Odessa

Posted on January 13th, 2010 by


A blue tram, with a broken windscreen, rattles and sparks  its way past my table. Finding a decent cup of coffee in this city of dust and dry bread seems to have acquired a disproportionate importance.  I persuaded the café owner to turn off the soft porn he was watching in favour of some anonymous football. It was a little much for 8 am. This  city is awash in a tide of sex, as if men having nothing better here to do here but to let the women, work or beg, clean, cook, have children, be gawped at, pawed, hit, abused and ignored. This moral torpor is not unlike the canker crawling across the neo-classical buildings, which will spread until the last kind stone of the beautiful city by the sea has been replaced by a creeping carapace of concrete, sweeping over the plaster work and pargetted delicacy that makes this city famously beautiful. Johanness Ebert, the Goethe Institute chief, told me that some workmen came to repair the ceiling of his elegant flat in Ky’iv. Part of the ornate stucco work was slightly cracked. Before he could protest, the builders had started to hammer the sculpted wall away.

“Stop it, that’s history.”

“What’s the problem, you can just get a fiberglass replacement at the store…”

Nina Goncharenko’s husband died last year. She told me that there is a real crisis. The men still expect that their women do absolutely everything, whilst they sit around, playing chess and drinking. Walking around the city, I see that she is right women running shops, driving trams, looking after children, cleaning, chatting over a broom. I see men drunk, fighting, squatting on the pavement, bumming cigarettes and leering at the passing girls. I am disgusted with my sex.
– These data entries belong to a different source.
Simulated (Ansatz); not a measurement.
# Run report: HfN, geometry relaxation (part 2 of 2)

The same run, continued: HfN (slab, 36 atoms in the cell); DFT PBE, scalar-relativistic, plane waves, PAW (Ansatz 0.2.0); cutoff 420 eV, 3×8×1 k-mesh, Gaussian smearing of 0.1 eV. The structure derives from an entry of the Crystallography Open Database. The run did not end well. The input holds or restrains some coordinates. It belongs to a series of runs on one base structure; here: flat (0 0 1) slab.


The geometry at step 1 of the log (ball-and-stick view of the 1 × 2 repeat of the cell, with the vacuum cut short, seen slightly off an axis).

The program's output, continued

On the corner of one street, a woman who looks like my grandmother is unsuccessfully trying to sell some limp tulips. It is a cold morning, and she is bundled up in a thick dusty overcoat and a headscarf that all but completely covers her face. Her lips are almost blue with cold, and she rocks backwards and forwards on her uncomfortable plastic stool, singing to herself. She looks eighty, but life is hard here; she might equally be fifty years old. At the end of the day, she is still there, and her bucket of flowers is as full as it was in the morning. Aramand Richelieu would be appalled; despite its cosmopolitan ‘feel’, the city was abandoned everything that he founded it to be, in pursuit of western ideals, the fast buck, the underclass, and large scale child abuse, hiding behind the barely more respectable screen of vice.

As I watch, two policemen on a street corner pull over an old couple driving a rusty car. They force them out, spread their belongings on the pavement, before ‘booking’ the driver for every minor vehicular offense which they can invent, including, and I saw it tested, not having a properly functioning car horn. Not twenty yards away, a black Mercedes with smoked window idles by the kerb, whilst a cluster of the ‘beautiful girls of Odessa’, mostly, as far as I can see, fifteen or sixteen-year olds, and one fragile looking boy, pass money in through the window of the car. The old couple succumb to the inevitable, and pay the bribe. The policemen tear up the report form and let them go, laughing. This was a reality that the elder Richelieu, the Cardinal, Armand’s ancestor would have recognized, and maybe even applauded, but the Great Nephew would have held hiss head in hands and wept at the end of his wonderful dream.